In answer to your question about the delimiting role: I am personally trying to use the round brackets to delimit data in the hash fragment, because those delimiters are unused in HTTP/S and therefore are unambiguous for my purpose. The point is, the delimiters are supposed to be unreplaceable in ALL schemes (as far as I understand the spec) because some other/future scheme may use it, and URI/L/IRIs processors are not required to know scheme-specific details. That's why the delimiter set exists.
OK, so yes, the first part I quoted was the relevant part of RFC3986, which makes the round brackets a reserved character. This is from RFC3987, which you say is what browsers currently implement:
2.1. Summary of IRI Syntax
IRIs are defined similarly to URIs in [RFC3986], but the class of unreserved characters is extended by adding the characters of the UCS (Universal Character Set, [ISO10646]) beyond U+007F, subject to the limitations given in the syntax rules below and in section 6.1.
Otherwise, the syntax and use of components and reserved characters is the same as that in [RFC3986].
Which indicates the round brackets have the same delimiting status as the apostrophe, exclamation, and dollar sign. Some of which are escaped by FF, and some of which aren't.
'87 states in it's section 2.2: (identical to '86)
ipchar = iunreserved / pct-encoded / sub-delims / ":" / "@" iquery = *( ipchar / iprivate / "/" / "?" ) ifragment = *( ipchar / "/" / "?" )
To anticipate your point that because the round brackets do not _currently_ have a defined use as a delimiter in HTTP, therefore browsers (which should be fully aware of their own scheme, after all) are allowed to interchange them for the escaped version: they can't. Not allowed.
Historical equivalent: For a long time, the square brackets [ ] had no known specific use, but were one of the reserved delimiters. Later on, they were 'called up for use' to enclose IPv6 addresses, and a LOT of software promptly broke from randomly escaping them. There's still fallout.
The spec you quoted says, as far as I can tell, the ( ) should never be mangled. Sure, we don't generally see them used in URL/IRI's, but perhaps this is why. Is there a FF document that gets into the details?
Sorry to be verbose, but just to be clear: none of this is happening in the FF URL bar. You can type in round brackets and it works just fine. You can bookmark pages and drag links to other browsers and it's all good, the brackets are preserved.
It's only when you text copy the link _from_ the location box and paste it into an editor using normal copy-and-paste that the ( ) get mangled. (the same way the http:// magically gets added) So FF is inconsistent with itself?

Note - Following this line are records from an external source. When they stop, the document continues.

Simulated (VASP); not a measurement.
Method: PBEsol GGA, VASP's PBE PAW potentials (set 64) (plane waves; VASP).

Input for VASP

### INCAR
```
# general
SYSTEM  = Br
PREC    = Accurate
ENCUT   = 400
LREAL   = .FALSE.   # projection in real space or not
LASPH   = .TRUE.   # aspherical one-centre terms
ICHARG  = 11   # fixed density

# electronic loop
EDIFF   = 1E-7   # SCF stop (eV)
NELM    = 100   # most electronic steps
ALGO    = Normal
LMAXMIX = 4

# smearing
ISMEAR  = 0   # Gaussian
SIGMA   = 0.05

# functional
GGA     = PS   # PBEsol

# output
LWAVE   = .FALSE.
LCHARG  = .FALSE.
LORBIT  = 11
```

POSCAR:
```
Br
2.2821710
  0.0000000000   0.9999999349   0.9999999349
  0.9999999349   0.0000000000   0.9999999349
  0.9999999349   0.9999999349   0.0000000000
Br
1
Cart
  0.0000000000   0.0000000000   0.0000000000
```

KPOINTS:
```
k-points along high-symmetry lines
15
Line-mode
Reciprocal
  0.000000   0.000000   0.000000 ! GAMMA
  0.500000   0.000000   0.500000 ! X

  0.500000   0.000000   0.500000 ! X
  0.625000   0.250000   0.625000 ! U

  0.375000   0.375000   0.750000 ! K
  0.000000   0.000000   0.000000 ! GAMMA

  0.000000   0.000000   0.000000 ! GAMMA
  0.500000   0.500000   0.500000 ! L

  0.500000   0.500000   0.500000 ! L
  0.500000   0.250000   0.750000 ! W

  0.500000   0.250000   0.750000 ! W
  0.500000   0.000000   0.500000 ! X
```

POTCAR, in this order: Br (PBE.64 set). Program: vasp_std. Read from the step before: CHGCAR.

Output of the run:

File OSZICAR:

I think I've talked myself into this being a flat-out bug, and will log it as such. Wonder how long it's been there.
Hello JeremyLee, Thank you for your answer. I agree with you on that last part where you say that Firefox is inconsistent with itself. I have noticed myself that Firefox is not always working as it should according to RFC3986. What I wanted to say about RFC3986 is that it seems to say (at least to me) that when a character is percent encoded by mistake, then it should be treated like the original character. So I think that when there is no delimiting role for the character, the URL processing application should treat both equally. From that point of view Firefox may be acting stupid, but it is technically not wrong. On the other hand, I am not an English speaker, so your knowledge of English is probably better than mine. Personally I find section 2.2 confusing, and a contradiction with the idea of reserved characters itself. I would prefer the situation where all delimiters are escaped to avoid any problem.
That is exactly true for the "non-delimiting" characters [a-zA-Z~_.-] which can be swapped at any time, but the purpose of the delimiters is precisely that they are NOT equivalent to their escaped codes. Ever. Otherwise they would be useless.
For example, the "?", "#" and "/" characters are also delimiters, and it is well understood that changing them to their escapes prevents URLs from working as intended, because the escaped version _must_ be treated as literal data, (eg, part of a filename) and not part of the URL syntax.
An example would be a query value that contains a question mark: http://server.org/page?query=%3F
It should be clear that you can't change either the "?" or the "%3F" into the other, or it changes the meaning of the URL. That's what makes "?" a delimiter character. The same logic is supposed to apply to the rest of the gen-delims, including the brackets.
And you are not supposed to know or care that the "http" scheme prefix does not currently use all the delimiters. (scheme-specific knowledge) It might one day, like the square brackets. For all you know, they're used in the "wais" or "ftp" schemes.
At least, this is _my_ current understanding after reading docs for a week. I keep hoping there's another document out there which explains the FireFox point of view. There just doesn't seem to be any logic to it, with inconsistencies everywhere.
Actually a better example would have been: http://server.org/page%3F.php?query=something
is actually legal and would work fine. (Once the first ? is hit, everything up to the "#" is data.)
I have this problem, too, and I think it is a bug, for the following simple argument:
Copying an URL from the location bar and immediately pasting it back into the browser's location bar, should result in precisely the same HTTP request, since these are inverse operations:
request = paste( copy( request ) )
In Firefox, this is not the case, because signs like '(' are encoded when copying. If the paste(copy(request)) is sent to the server, the percent signs of encoded chars are encoded again. For the server, this results in a different URL (and will usually lead to a "Not Found" reply).